Friday, March 30, 2012

Time for a little Mega Millions dreaming...

So, have you purchased your Mega Millions ticket yet? There are only a few hours left to snag a chance at the record-breaking $640 million jackpot. Yep, $640 million. That’s over half a billion dollars, for anyone as mathematically challenged as myself. Half a billion. That’s a frighteningly enormous amount of money. According to a 2008 article in the Anchorage DailyNews, that would buy you “179 million Big Macs, 23 million toasters, 12 million tires, 200,000 flat screen TVs, 83,000 sets of diamond earrings or 1,500 houses.” Granted, it still wouldn’t put a dent in our national debt, but that’s a freaking lot of Big Macs.
I started buying Mega Millions tickets several months ago on a whim. Call it a low cost, non-guaranteed investment plan. I buy one ticket per drawing, which amounts to two per week, and I play the same set of numbers that my children selected months ago for every drawing. The dreamer in me hopes we’ll hit one day and be instantly and permanently freed from any and all financial stress in our lives. The pragmatist in me grumbles over the two fewer dollars I have available to add a biscotti to my coffee once a week. (I often wonder which would do me more good.)
So I bought my two tickets on my Monday grocery run not really paying any attention to the frenzy surrounding the climbing jackpot, and now I’m almost a little scared. Not that I’d actually win or anything—according to experts, I’m more likely to get struck by lightning, eaten by sharks, fatally stung by a bee and elected president all in the same day. But, seriously, could you imagine winning $640 million? What a massive responsibility that would be. The mere idea of it is almost crushing. You would have to remain anonymous to avoid being hounded day in and day out, not only by the press, but neighbors, Facebook friends, old roommates, your bridal party that you haven’t talked to in over a decade, the guy at the gym who only ever talks to the hot young chicks…(I know what you’re thinking—I’d never have that problem because I don’t actually exercise. Ever. You’re on to me.)
But how do you keep a $640 million secret? No matter how hard you try, someone at some point is going to notice that your faded, outdated wardrobe has somehow miraculously been entirely updated, that your tired-looking house is suddenly getting new siding, an addition, fresh landscaping, and has, for some reason, a Dumpster sitting in the driveway filled to the brim with household items that seemed acceptable only a week ago but are now deemed too trashy for human use. Oh, and next to the Dumpster are two shiny new sports cars to replace the rusted out, 100,000+ mile junkers that sat there only the day before. It would be somewhat obvious, I would think.
I’m not going to spend too much energy worrying about the anonymity strategies I would engage, or how I would convince the neighbors that our refinance proved slightly more profitable than we expected. Instead, I’m going to take a minute to dream of what I would do with all that cash. So here’s my top ten list, in no particular order:
1.      Pay off all debt.
2.      Secure funds for retirement, education, emergencies, etc., so that our family will never have to worry about money again.
3.      Get everyone in my and my husband’s family out of debt.
4.      Give gobs and gobs of it to charity.
5.      Take my and my husband’s entire families on an all-expense paid trip to Disney World for as long as everyone can get away.
6.      Replace both of our not-so-gently used vehicles.
7.      Hire a contractor to complete every home improvement project I have ever dreamed up.
8.      Hire a contractor to complete every home improvement project my parents have dreamed up for their house.
9.      Set up a fund that will pay for every vacation we can dream up forever.
10.  Live happily ever after J
How about you? What would you do?

Friday, March 9, 2012

How do you know when it’s time to let go?

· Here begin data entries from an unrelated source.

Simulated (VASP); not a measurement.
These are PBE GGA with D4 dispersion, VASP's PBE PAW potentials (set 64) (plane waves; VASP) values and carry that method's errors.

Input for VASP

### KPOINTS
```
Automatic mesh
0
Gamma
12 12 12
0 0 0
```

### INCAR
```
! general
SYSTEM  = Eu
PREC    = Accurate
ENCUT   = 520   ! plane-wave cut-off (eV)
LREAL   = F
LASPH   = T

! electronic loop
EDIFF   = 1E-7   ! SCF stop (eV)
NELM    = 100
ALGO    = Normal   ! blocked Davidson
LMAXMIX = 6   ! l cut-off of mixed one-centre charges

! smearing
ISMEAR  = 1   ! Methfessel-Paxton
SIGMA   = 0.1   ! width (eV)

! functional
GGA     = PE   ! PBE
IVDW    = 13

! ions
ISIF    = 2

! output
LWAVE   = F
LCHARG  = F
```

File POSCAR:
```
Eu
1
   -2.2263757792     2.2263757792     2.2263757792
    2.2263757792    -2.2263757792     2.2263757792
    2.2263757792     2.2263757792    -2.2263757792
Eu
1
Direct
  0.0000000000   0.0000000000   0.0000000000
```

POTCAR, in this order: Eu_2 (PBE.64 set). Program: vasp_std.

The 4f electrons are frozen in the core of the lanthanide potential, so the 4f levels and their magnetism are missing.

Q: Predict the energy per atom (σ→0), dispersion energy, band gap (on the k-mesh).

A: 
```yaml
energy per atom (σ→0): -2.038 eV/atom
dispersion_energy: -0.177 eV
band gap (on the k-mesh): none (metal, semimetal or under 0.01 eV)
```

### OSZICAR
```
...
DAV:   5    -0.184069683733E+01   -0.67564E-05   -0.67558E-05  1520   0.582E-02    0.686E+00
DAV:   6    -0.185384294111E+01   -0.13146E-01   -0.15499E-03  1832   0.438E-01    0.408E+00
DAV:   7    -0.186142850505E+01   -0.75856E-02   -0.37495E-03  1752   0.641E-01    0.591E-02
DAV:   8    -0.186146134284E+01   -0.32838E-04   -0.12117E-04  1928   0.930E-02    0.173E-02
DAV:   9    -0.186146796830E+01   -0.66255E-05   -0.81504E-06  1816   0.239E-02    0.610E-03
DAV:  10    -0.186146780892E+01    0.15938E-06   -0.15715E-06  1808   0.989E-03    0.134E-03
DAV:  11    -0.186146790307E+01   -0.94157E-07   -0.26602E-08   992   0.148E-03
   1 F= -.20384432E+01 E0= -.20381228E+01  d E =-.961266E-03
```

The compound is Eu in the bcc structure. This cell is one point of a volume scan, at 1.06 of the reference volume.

I know many people struggle with this question on far bigger issues than the one I’m struggling with now; things like floundering marriages, destructive long-term friendships, or that 80’s haircut that’s just too rockin’ to lose (it’s not, but…well, you know). It’s easy to identify why these things are bad for (you’re fighting all the time, the person makes you feel bad about yourself, it’s likely to land you on What Not to Wear), and yet for any of a plethora of reasons, you hang on.

Often this is seen as a good thing. Tenacity. Perseverance. Stick-to-it-iveness. These are all hailed as admirable traits. Don’t be a quitter, we instruct our children. Never give up. Believe in yourself. Hang in there. But sometimes you do indeed have to let go. For your own sanity, heath, fashion sense, whatever. I think I may have reached that point with my first novel.
I started this tome back when my darling second-grader was just learning to talk. The idea came to me while driving past a cemetery one chilly fall night when numerous blue votive candles burned, commemorating loved ones now passed. I shivered at the idea of setting the first scene of a story there—a good, creepy, ghost-story shiver. The book grew from that point. But not in anything close to a linear direction. It branched and weaved, it morphed, expanded and regrouped. It changed direction at least twenty times.

I remember taking the first chapter (a mere 30 pages of the first draft) to a writer’s retreat, confident that my gift would wow the other attendees and leave them all wondering why they were even bothering with their craft when such natural talent exists in the world. I was informed (politely, but in no uncertain terms) that no middle-schooler would choose to read 30-page chapters rather than play the Wii. At first I felt affronted. Obviously they hadn’t grasped my vision. They hadn’t heard enough of the story. They couldn’t see the big picture. Didn’t they know how long Harry Potter was?
But after I stewed for a while, I felt stupid. Of course they were right. How could I not have seen it? What had I been thinking? And so I revised and rewrote, cut and pasted, reworked and reorganized. Feeling proud of the progress I’d made, I sent the manuscript to the editor from the retreat, who liked it, But…

And so I rewrote again. Feeling proud once again, I submitted again. But fourteen agents didn’t like it enough to request more.

And so, again, I’m revising. And yet, after almost seven years working with this story and these characters, I’m still getting feedback that says my characters aren’t well defined enough, that their story isn’t jumping off the page. I’m now wondering, is it time to let them go? Perhaps I’ve done all I can with this story, with these two middle-school boys and the ghosts that haunt them. Maybe this story is destined to be mine alone, and not one I’ll ever share with the world. Maybe it’s time to lay them to rest just like the many departed souls in the cemetery.

But, just like a bad relationship or a comfortable haircut, it’s so hard to let them go.